James on his bicycle, moving deliberately through the cars and lorries of our time, to which he hardly seemed to belong. James absorbed, giving his hair a quick double flick of the fingers, or tossing it back with a shake. James directing his Rising Ground theatre group, his masks themselves works of art; more people acting than in the improvised auditorium; falling off the stage with the intensity of his playing . . . I hear him on the phone, that voice gone even quieter, gentler, towards the end: "How're you keeping, Des?" Or he is opening the latches on the shed, to show his latest sculpture, worn green trousers, battered pullover draped over his back; strong fingers fumbling at the lock; unsmiling and somewhere beyond praise; interested, now, in the technicalities of the piece. Genius wonders about the refinements, taking the vision as a datum.

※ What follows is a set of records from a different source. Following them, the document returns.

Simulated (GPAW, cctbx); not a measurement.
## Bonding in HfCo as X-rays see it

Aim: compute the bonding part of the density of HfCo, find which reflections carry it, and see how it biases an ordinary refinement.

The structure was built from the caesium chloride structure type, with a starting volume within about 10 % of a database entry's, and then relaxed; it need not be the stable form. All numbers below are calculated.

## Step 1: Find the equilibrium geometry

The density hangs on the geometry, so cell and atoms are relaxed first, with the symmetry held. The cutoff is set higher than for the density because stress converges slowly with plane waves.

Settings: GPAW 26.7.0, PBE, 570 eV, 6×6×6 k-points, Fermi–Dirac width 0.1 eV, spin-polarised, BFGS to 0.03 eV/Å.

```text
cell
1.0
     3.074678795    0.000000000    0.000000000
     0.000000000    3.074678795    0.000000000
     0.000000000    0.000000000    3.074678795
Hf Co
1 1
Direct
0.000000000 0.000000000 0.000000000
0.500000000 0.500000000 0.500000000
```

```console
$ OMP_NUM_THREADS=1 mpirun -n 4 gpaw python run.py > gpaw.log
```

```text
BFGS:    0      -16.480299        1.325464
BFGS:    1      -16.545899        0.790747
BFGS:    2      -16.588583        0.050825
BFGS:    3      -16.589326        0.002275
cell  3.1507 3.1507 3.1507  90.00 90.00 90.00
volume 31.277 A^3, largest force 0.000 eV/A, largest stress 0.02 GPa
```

He had little sense of limitations. At a time when the rest of us were struggling within sonnet limits, James was creating epics. His last, magnificent horse and rider towered 16 feet high, though fashioned from individual planks, dowelled together; the work of five years. A recent show featured no fewer than 12 giant figures following a horseman, finally taking over Dublin Castle for the Irish. Astounding.
"That's right" in our kitchen, warming to some comment: a theme developed, sometimes with anger, generally with humour. Rarely an evening but, at the mention of someone, James would suddenly leave the room only to re-enter as the person in question. Not mimicry, really: a recreation, with gesture, expression, and accent. I will never laugh like that again. A reminder, of course, that James was a dramatist too - author of a score of plays and playlets apart from The Scatterin', of which the Times critic wrote that it displayed "the best ear since Sean O'Casey". Did our National Theatre commission anything from James? They lost one of his submitted scripts, even as they were commissioning someone else who had never written a play before.
He picketed then, as he did on O'Connell Bridge at the time of the hunger strikes of 1981 - the denouement of which left him so devastated that he began to question his vision of Ireland. An ideal in which he believed so passionately that he ran twice in the general elections of the late 1970s, on the platform, "Art for the People". I can hear Michael Kane's voice from a loudspeaker urging Ballyfermot to "Vote McKenna, your culture candidate!". James McKenna TD? Alas, no: who could take it seriously? Yet other countries believe in their intellectuals enough to vote some of them into power - and what a catalyst he would have made.
James standing a round; taking presents out of his shoulder-bag; or buying a painting he didn't want (some left uncollected here) - because one ought to support the artist. He cycled to us from Dublin once, a marble sculpture on the carrier, as a gift - one of many. Commissioned to make something for the Hopkins Summer School, he spent most of the money on the actual limestone and then worked a year creating a monument fit for Pharoah's tomb. James!
James in a rage at the implications of something said or done: some betrayal of the ideal. I have seen him throw a chair in a crowded pub; roar out insults; slice off one corner of a drawing for a "critic"; refuse to shake hands with a friend late (again) for the meeting of the Samhaildanach group we founded; and stalk out my front door for home, at three in the morning. Anger was the other side of reverence - Christ with his whip. Of James's notoriously volatile temper, Blake's comment seems apposite: "Those who restrain desire do so because theirs is weak enough to be restrained." Yet no one was gentler, or led a more austere life.
James singing The Dance of Art or Bunclody with such commitment that it became a sacred moment. James in a mask, reciting As Kingfishers Catch Fire, voice quivering, stunning a multi-national crowd into awe. Yes, awe. James in a pub, surrounded by delighted visitors, talking twenty to the dozen, throwing in a hilarious vignette, enlarging on someone's comment, a virtuoso.
I still laugh remembering his witticisms: "Savonarola/And his fiery Farola." "Stalin was 5 foot two; Hitler, 5 foot four; Saddam is 5 foot five . . . and I'm not all that big myself." (He was five foot four.) The pas de deux we improvised on the banks of the Barrow, in a send-up the ballet ritual: the quivering legs, the mock seriousness, the po-face. O Death, where is thy victory?
Who will lead us in the battle now? Who will energise us by his fierce love of Ireland and his fury over any betrayal of her destiny? Who will challenge, simply by his presence, all the vulgarity and exploitation which surround art more than ever before? Who will remind us of the lack of beauty in our lives - or do more to counter it? Who will make us laugh? Who will be our inspiration? For Christ plays in ten thousand places/Lovely in limbs and lovely in eyes not his.
God bless James, the best human being, the purest spirit, and for many of us, the finest Irish artist of our time. We did not deserve you but your memory will inspire us. And your achievement.